Basic Data Types
Not to oversimplify, but there are four basic data types in C++: booleans,
integers, floats and strings. These four data types will typically have
different
names in an actual program:
-
A boolean is a relatively new intrinsic data type — it is preferred over
various other substitutes that were present in earlier versions and languages. It has the identifier "bool."
-
An integer might be called a "short," an "int," or a "long," and this list
doesn't begin to cover the numerous minor variations.
-
A float is as likely to be called a "double" in a modern program, but its
basic behavior remains the same.
-
A string is not a number like the other data types, it is a sequence of
characters.
Each of these data types has a special area of applicability, and may sometimes
be converted into one of the other types. Here is a short exposition of the numeric data types:
-
Booleans
are used to indicate one of two states — true or false:
bool equal = (x == y); // true if x equals y
Booleans can only contain one of these two states, not a numeric value.
-
Integers
can contain a "whole number," a number that does not have a fractional part:
int x = 1234;
If you attempt to assign a number with a fractional part to an integer, the
fractional part will be truncated:
int x = 2.0/3.0;
cout << x << endl;
This code snippet will print "0," not ".666666," as you might expect.
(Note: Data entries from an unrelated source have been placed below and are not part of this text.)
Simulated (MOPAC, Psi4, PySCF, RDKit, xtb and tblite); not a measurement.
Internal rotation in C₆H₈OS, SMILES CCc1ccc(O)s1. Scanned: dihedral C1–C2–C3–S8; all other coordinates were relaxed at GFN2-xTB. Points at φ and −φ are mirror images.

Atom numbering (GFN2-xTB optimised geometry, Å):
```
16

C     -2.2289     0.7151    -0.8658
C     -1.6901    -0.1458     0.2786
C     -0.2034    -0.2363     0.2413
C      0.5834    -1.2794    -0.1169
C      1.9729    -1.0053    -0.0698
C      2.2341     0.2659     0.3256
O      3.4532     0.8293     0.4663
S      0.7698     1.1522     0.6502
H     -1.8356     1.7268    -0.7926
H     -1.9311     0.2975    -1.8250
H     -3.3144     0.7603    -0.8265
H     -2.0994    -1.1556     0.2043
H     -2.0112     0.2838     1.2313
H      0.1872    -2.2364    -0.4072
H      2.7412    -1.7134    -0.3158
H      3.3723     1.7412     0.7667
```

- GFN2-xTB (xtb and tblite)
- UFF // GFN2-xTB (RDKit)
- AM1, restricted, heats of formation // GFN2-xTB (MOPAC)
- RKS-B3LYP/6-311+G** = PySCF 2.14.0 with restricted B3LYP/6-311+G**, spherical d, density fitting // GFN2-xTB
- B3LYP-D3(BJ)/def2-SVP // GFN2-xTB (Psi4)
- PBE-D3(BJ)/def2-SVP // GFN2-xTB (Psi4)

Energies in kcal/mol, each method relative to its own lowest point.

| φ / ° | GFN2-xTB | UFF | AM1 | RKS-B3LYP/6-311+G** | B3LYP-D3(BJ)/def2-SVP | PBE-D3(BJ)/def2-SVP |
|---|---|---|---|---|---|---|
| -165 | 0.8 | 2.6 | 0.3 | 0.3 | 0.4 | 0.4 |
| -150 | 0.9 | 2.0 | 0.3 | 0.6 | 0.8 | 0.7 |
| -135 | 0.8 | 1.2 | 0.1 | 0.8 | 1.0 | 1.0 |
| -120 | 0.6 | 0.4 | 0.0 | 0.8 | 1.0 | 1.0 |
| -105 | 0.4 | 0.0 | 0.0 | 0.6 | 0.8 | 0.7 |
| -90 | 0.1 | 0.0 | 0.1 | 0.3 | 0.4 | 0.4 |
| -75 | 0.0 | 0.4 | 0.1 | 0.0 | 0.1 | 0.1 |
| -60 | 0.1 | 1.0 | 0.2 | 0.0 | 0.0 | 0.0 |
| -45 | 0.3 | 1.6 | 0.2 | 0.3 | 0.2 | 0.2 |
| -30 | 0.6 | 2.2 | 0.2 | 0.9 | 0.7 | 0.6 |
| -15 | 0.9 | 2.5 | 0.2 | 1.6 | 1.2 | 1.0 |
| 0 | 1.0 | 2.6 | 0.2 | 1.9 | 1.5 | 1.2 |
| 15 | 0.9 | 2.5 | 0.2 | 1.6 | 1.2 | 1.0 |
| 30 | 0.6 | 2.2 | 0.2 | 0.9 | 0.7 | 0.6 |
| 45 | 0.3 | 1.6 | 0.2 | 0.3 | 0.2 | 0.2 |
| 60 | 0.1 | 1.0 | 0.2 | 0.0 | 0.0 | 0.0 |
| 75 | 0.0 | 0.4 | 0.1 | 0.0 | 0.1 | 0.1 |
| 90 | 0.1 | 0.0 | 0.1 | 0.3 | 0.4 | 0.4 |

Integers typically can contain a fixed range of signed values. The maximum
value of these signed numbers may vary from system to system and compiler to
compiler, so it is a very good idea to know what that range is. Typically, the
C++ header file "limits.h" will contain the numeric limits apropriate to your
compiler. An experienced programmer uses the values in "limits.h" to assure the
numeric limits are not exceeded.
-
Floats
can contain a "floating-point" (hereafter FP) number, a number than can contain
a fractional
part, and a number that may have an exponent. Typically a float is declared
using the keyword "double," a comparatively large float that is most commonly
used in modern programs. The old keyword "float" is only used where storage is
limited, as for example when a very large array is declared and the numeric and
resolution limits are small and well-established.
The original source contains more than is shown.